Young and restless: Protest parallels in Thailand and Hong Kong
Bangkok, Thailand — Hong Kong and Thailand have both seen their streets filled with protesters daring to take on an entrenched political elite and to discuss once-taboo subjects in their push for greater freedoms.
Voranai Vanijaka, a political analyst at Bangkok’s Thammasat University, said tech-savvy youths in both territories have “shared cultural values”.
“(It’s) the love for freedom and the courage to fight for change,” he told AFP.
Here are five similarities.
Taking on powerful targets
Both movements are primarily motivated by inequality and democracy, but in pushing for a greater say in how their fates are forged, they are taking on formidable foes resistant to change.
For Hong Kong, it is the Chinese Communist Party, which crushes dissent on the mainland and has increased control over the restless semi-autonomous city.
Beijing has rejected calls for greater democracy and police accountability and has since blanketed the finance hub in a national security law that has, for the meantime, snuffed out mass dissent.
In Thailand, it is the monarchy — backed by the powerful, coup-prone military — that sits at the apex of the political pyramid.
For now, it is unclear how the palace will react to the Thai protests, but in previous periods of turbulence, it has played a pivotal role in deciding the outcome.
Rule of law or rule by law?
The way authorities use the law have been key catalysts.
The initial spark in Hong Kong was an eventually aborted attempt to allow extraditions to the authoritarian mainland’s party-controlled courts.
The protest movement then morphed into a wider push for universal suffrage and opposition to Beijing’s rule.

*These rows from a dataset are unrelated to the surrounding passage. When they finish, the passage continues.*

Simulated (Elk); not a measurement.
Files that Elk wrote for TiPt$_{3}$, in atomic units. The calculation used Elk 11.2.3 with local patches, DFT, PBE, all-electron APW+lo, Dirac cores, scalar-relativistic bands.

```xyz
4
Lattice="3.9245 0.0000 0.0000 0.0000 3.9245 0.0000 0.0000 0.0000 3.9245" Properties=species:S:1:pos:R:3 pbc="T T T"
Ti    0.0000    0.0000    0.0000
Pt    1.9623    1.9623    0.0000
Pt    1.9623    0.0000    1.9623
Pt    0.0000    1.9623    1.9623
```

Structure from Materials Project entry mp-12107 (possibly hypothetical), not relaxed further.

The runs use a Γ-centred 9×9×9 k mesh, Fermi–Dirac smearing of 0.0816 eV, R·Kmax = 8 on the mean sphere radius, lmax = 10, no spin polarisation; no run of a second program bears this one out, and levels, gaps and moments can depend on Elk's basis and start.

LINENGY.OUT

In Thailand, the kingdom’s draconian lese majeste law — which shields the monarchy from criticism — has been a crucial component of calls for reform, as well as prosecutions under broadly-worded sedition and cybercrime laws.
Multiple critics of the Thai monarchy have also disappeared, with Human Rights Watch recording at least nine cases involving activists overseas.
The current round of protests came after activist Wanchalearm Satsaksit was allegedly kidnapped in Cambodia in June. He hasn’t been seen since.
Youngsters are at the heart of calls for reform.
Hong Kong’s huge rallies represented a broad swathe of society, from students to lawyers, bus drivers, civil servants, and teachers.
But the frontline activists — and those embracing increasingly violent tactics — were overwhelmingly young. Many face prosecution and years in jail.
Some of Hong Kong’s most visible activists, such as Joshua Wong and Agnes Chow, were teenagers when they first got involved in politics.
Thailand’s protest leaders — most of whom have been arrested in the last week — are in their early twenties and are similarly more willing to embrace confrontational tactics than older generations.
Taboo topics have been thrust center stage.
In Hong Kong, young activists were far more willing to embrace the idea of autonomy and even outright independence from China — a concept that remains a red line for Beijing.
As the protests dragged and authorities refused major concessions, chants and flags declaring “Liberate Hong Kong, revolution of our times” became commonplace.
In Thailand, even talking about the concept of reforming the monarchy is enough to land someone in jail.
But people have begun to lose that fear.
Young activists have given speeches for the lese majeste law to be abolished and called for the king’s huge personal wealth — estimated to be some $60 billion — to have a clear division of assets between public and personal.
Thai protesters donned hard hats, goggles, gas masks, and umbrellas against water cannon over the weekend in images that could have come straight out of Hong Kong last year.
Young activists in both places have also swapped tactics online and offered messages of support.
Both movements are using encrypted social messaging platforms to mobilize, and have opted for flashmob rallies — especially since authorities arrested key leaders.
Hand symbols have also taken center stage.
In Hong Kong, a raised palm symbolizes the “Five demands, not one less” slogan.
The Thais, meanwhile, have embraced a three-finger salute from the dystopian movie “The Hunger Games.”
Analyst Voranai said Thai protesters are currently “much less radical than their Hong Kong counterparts”.
“But at the core, it’s the same: freedom.”